So certain are members of the Council that there will be no opposition to the American plan from the side of the Soviet Union, that Mr. Hammarskjold has already scheduled his departure. Of course, he can change his travel plans, but right now he is understood to be planning to leave for the Middle East on Monday, April 2.

Mr. Hammarskjold conferred briefly today with Arthur C. Liveran, Acting Deputy Chief of the Israel delegation. While neither would discuss the subject of the conference, which lasted only 15 minutes, the Secretary General is understood to have asked Israel not to insist on being heard at the forthcoming Security Council meeting. Similar requests are understood to have been made by the UN chief to the eight Arab delegations here.

Britain’s Sir Pierson Dixon, this month’s president of the Council, backed by the United States and France, is known to desire a brief Council meeting which would offer no opportunity for Israeli or Arab charges and countercharges and thus make it unnecessary at this point for the Council to attempt to evaluate the truth of the various accusations that troops of both sides are being massed with aggressive intentions it is quite certain that neither Israel nor the Arab delegations will oppose these plans.

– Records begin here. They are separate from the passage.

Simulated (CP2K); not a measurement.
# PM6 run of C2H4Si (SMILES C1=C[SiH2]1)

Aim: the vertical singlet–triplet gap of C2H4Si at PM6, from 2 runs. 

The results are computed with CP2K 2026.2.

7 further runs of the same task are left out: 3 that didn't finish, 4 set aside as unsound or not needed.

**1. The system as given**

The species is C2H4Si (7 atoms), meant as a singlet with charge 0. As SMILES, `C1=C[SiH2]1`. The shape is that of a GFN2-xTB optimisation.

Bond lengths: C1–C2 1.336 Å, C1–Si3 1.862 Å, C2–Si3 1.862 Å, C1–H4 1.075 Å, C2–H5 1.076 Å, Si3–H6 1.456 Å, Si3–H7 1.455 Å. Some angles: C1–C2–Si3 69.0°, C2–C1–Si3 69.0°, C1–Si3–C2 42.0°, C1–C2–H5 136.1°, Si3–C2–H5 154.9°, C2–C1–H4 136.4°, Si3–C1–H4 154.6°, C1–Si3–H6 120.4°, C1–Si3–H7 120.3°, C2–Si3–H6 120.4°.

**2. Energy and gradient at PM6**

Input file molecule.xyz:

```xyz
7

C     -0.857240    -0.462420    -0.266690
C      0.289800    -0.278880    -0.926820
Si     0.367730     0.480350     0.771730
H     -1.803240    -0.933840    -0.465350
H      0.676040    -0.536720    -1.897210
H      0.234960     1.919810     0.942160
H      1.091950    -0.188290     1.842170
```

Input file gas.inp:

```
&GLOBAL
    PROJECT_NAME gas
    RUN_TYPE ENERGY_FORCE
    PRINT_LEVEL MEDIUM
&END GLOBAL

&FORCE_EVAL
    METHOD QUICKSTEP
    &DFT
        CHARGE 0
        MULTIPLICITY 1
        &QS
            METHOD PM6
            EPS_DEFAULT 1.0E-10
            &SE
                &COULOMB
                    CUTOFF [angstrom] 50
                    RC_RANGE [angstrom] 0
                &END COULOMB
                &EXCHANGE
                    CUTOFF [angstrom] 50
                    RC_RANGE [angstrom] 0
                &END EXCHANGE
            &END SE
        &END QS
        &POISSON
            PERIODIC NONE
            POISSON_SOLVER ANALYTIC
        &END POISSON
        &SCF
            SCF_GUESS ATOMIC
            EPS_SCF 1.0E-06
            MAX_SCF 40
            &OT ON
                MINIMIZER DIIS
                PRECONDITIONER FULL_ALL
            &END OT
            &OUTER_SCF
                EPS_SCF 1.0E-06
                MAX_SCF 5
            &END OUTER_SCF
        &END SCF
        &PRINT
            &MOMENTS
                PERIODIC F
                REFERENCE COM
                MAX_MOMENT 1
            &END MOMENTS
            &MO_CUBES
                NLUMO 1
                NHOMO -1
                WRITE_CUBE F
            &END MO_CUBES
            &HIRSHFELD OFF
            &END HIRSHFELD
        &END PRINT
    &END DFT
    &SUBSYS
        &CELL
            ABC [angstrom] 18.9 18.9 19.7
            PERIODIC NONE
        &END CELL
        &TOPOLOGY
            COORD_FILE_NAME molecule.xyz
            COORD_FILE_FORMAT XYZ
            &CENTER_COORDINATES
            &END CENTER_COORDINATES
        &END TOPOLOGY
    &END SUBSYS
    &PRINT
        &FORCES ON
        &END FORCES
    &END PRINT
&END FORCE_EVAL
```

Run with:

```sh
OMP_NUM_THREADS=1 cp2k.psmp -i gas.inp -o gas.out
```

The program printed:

U.N. CHIEF WILL SEEK TO BRING NASSER AND BEN GURION TOGETHER

Meanwhile, Mr. Hammarskjold is also conferring with Henry R. Labouisse, Jr. director of the UN Relief and Works. Agency for Palestine, which is in charge of relief rehabilitation and resettlement for the 900,000 Arab refugees. Mr. Labouisse came here this week and has thus far avoided seeing any newsmen or discussing his mission here with anyone, except on the highest UN level. However, his presence here, in response to a summons by Mr. Hammarskjold, underscores the fact that the refugee problem will figure heavily in whatever Middle East peace plans Mr. Hammarskjold may be mapping.

While the Secretary General was understood to have been cool to the Western proposal that he try his hand at pacifying the Middle East, he is reported now to be determined to make a very strenuous effort to perform what would be considered by diplomats a “miracle”– to get Egyptian Premier Gamal Abdel Nasser to agree to a face-to-face conference with Israel’s Premier, David Ben Gurion.

Mr. Hammarskjold is understood to have told leading diplomats here after his return from his recent visit to Cairo and Jerusalem that he is convinced that the only solution to the Middle East war tensions is a personal meeting between Col. Nasser and Mr. Ben Gurion without any third party. He is of the belief that while such a meeting cannot be brought about quickly he may be able to persuade Col. Nasser that Egypt should start trying to clear the political paths, internally and in the Arab League, towards such a meeting with Ben Gurion in the not too distant future.